When I was about 14 my parents separated and I lived at my Grandmother’s for a while and attended Enmore Boys High which was a pretty tough school and a bit of a culture shock. The surprise at that school was the keen interest in music displayed by some of the toughest kids in my class. The music teacher was the conductor for the Sydney Youth Orchestra and was able to engage the boys in a way that was very different from the “usual” music teacher. He would sometimes bring his portable record player to class to play classical music. He would hand out score books of the piece that was being played so the students could follow the progress of the piece. I have to say that was a great way to appreciate classical music.

A year later when I was approaching 15, I moved to Cootamundra to live with my Uncle and Auntie, who owned the “Globe Hotel” there, though that wasn’t as much fun as it might have seemed. I joined an Anglican Church Choir and met up with some other kids who wanted to form a band and wanted me to do most of the singing. One of them lent me a four string guitar so I could play along with the songs. That was my first guitar and I loved it. Typically I was always getting into trouble for practicing and not doing homework. We got our first gig playing at a church dance. We learnt seven songs and we had to do four sets (called brackets in those days) so we had to play the same seven songs every set but we changed the order each time in the vain hope of fooling everyone at the dance. It didn’t work.
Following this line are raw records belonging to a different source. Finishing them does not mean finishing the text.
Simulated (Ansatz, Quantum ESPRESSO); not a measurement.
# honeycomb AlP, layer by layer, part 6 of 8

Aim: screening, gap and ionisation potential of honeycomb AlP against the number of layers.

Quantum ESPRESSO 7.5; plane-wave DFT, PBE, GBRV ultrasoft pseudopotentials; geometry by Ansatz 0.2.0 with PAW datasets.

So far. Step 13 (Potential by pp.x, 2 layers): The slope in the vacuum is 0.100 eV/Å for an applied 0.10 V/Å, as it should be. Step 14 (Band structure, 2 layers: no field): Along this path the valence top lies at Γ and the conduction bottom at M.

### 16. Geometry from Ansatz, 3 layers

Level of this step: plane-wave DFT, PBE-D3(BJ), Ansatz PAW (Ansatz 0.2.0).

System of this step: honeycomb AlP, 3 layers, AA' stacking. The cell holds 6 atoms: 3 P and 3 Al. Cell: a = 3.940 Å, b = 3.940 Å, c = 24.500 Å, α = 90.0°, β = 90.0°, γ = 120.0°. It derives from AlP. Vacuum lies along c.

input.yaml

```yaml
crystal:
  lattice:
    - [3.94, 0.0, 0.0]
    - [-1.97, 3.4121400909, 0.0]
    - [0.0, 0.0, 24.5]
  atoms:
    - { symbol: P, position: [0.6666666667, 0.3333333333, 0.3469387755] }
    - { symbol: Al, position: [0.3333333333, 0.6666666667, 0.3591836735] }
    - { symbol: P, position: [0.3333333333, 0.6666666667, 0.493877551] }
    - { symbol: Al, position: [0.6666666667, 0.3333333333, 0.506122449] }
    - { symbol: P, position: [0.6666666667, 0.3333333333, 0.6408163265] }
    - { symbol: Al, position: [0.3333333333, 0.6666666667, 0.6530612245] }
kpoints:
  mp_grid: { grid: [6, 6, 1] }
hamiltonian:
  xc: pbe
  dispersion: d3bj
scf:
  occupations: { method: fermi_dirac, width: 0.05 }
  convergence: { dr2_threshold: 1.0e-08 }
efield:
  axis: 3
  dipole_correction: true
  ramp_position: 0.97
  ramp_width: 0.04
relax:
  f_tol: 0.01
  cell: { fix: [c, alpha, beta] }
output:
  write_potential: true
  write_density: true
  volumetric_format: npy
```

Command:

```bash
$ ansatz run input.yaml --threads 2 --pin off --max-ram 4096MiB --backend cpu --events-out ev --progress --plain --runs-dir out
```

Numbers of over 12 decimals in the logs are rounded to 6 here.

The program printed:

By the beginning of the next year my parents had re-united and were living in Kalgoorlie in Western Australia. They sent for me and I flew from Cootamundra to Sydney, to Melbourne, to Perth and then on to Kalgoorlie. I was so excited to be back with both my parents and this was to be the start of my entering the music industry. My Dad had a band and the bass player had to leave Kalgoorlie for two weeks on personal business and my Dad asked me if I thought I could fill in on bass. Weeks of practice followed and I did the two weeks with pains in my hands and arms and blisters on my fingers. I loved every second of it. Following that, my Dad asked me if I would like to play organ with the band. Of course I said yes, so with the help of the guitarist I learned all the chords for the band’s repertoire and spent six months on the side of the stage, pretty much out of sight, playing organ for my Dad’s band.

We moved to Perth just before my 17th birthday and after a few months and the odd pub gig around Perth we scored a residency at an iconic Perth nightclub, “Lindy’s”. We played six nights a week from 10pm till 3am and had the cream of Perth’s musicians coming in for jams every night of the week. That was a great grounding for me to be amongst such accomplished musicians. By the time I had turned 18 I knew what it was I wanted to do in my life. There was no thought of anything else but being a musician.

After I turned 18 the band, now called “Hi-Way 1”, set off for north Western Australia. We were booked to play the Walkabout hotel circuit from Geraldton to Port Headland. For about a year we made our way north until we reached Darwin where we worked for about another year. One night a few members from the “Troubadores”, a very popular show band, were in the audience and were so impressed with “Hi-Way 1” they called their agent to tell him about us. The agent was Ivan Damon one of the most influential agents of his time. Ivan had venues all over Australia that he booked and had more than 80 bands touring the country. Our next stop was Queensland.

We played Rockhampton and Townsville for around three months each and then headed to Brisbane playing at a club in Fortitude Valley. By the time I was 20 we had played at many hotels in Brisbane and I decided that it was time for a change. I left “hi-Way 1” and worked the Brisbane clubs and hotels for a while. By my 21st birthday I was working with some great musicians, we were later to become “Witzend” and lifelong friends.

Now 40 years later I’ve worked with some of the best entertainers, musicians and singers Australia has to offer, toured Australia several times and made some wonderful friends along the way. The music industry isn’t what it was. The gigs are fewer, the money relatively lower and the night clubs have changed. Don’t get me wrong I’m still out there working, just not as much. I’ve decided recently that all the knowledge of stage that I have acquired over the years I would like to pass on to other promising entertainers and musicians. So with that in mind I’ve started up a Training and Mentoring business called Rob McGowan Stage Coach. Hopefully that will keep me going for another 40 years.